Wednesday, April 29, 2009

Allegheny County's Inaccurate Assessments Violate State Constitution, Supreme Court Rules

The Supreme Court of Pennsylvania today ruled that the inaccurate and unfair property tax assessments Allegheny County's elected officials have been defending for years are so egregious that they violate the Uniformity Clause of the Commonwealth's Constitution:

Uniformity of Taxation
Section 1.
All taxes shall be uniform, upon the same class of subjects, within the territorial limits of the authority levying the tax, and shall be levied and collected under general laws.
The Supreme Court had three practical choices:
1) permit Allegheny County's current application of the "base year" system -- a system designed to rely on stale assessments -- to stand;
(2) prohibit the "base year" system and require every county to reassess regularly; or
(3) reject the "base year" system not as a concept but rather "as applied" by Allegheny County.

The justices -- by unanimous smackdown -- selected Curtain No. 3, sending the case back to county Judge R. Stanton "Told You So" Wettick (left), who has signaled his inclination to order a prompt and comprehensive reassessment. The Supreme Court's ruling -- practical, politic and just -- avoids simultaneous infuriation of every county in the Commonwealth while vindicating the rights of Allegheny County's property owners and renters. Justice Baer, in a concurring opinion, outlined a likely roadmap to practical application of the decision announced today.

County Executive Dan Onorato immediately displayed the mixture of defiance, poor judgment and indifference to morality that has marked his handling of the assessment issue for too many years -- and the quality of legal reasoning that produced the torture memos -- by declaring he found "enough room" in the decision to support a conclusion that the decision does not require a reassessment.
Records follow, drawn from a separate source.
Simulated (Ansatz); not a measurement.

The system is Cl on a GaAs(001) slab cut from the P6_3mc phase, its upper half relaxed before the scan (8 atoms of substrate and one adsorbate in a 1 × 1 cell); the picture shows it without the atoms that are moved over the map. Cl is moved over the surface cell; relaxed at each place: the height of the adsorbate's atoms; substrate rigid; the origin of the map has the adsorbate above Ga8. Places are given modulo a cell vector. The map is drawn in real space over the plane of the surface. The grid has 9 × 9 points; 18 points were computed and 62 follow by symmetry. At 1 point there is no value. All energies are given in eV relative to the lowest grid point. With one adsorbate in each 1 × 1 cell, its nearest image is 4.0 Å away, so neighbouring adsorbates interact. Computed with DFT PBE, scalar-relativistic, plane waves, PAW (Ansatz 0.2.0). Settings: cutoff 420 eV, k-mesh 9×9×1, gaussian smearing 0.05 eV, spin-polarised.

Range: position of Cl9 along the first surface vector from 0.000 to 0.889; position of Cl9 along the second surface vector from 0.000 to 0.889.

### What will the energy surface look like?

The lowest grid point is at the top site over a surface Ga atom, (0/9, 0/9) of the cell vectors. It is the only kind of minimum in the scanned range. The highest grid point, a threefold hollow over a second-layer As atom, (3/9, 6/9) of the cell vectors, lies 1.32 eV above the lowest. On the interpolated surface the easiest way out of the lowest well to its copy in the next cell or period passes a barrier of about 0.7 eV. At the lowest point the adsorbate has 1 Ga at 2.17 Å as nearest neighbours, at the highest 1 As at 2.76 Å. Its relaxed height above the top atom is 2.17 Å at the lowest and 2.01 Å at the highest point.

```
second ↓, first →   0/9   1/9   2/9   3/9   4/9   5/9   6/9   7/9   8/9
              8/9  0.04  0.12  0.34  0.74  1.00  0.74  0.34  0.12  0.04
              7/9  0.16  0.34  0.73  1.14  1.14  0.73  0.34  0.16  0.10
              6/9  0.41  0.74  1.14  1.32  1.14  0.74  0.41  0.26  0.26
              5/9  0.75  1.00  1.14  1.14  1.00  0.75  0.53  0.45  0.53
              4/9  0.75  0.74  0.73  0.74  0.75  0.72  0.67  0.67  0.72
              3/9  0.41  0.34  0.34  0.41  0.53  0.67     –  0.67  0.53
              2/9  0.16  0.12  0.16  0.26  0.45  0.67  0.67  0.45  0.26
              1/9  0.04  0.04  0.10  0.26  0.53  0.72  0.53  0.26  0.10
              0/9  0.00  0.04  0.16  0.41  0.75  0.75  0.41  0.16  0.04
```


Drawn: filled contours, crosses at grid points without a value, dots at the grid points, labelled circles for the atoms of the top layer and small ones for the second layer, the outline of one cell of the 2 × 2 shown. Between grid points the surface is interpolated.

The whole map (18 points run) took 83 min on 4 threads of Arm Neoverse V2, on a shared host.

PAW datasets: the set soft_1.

"I'm in my sixth year as county executive and we haven't done a reassessment yet," the county executive (and would-be governor) inexplicably boasted. The conclusion to be drawn from such a statement by a litigant is that Mr. Onorato must assume Judge Wettick does not read the Post-Gazette.

This decision is good news for owners of modest properties and those who favor justice, bad news for property owners in affluent communities and those who had been able to arrange remarkably favorable assessments, and perhaps the first hit of a one-two punch (the drink tax decision is pending) unlikely to improve Mr. Onorato's gubernatorial prospects.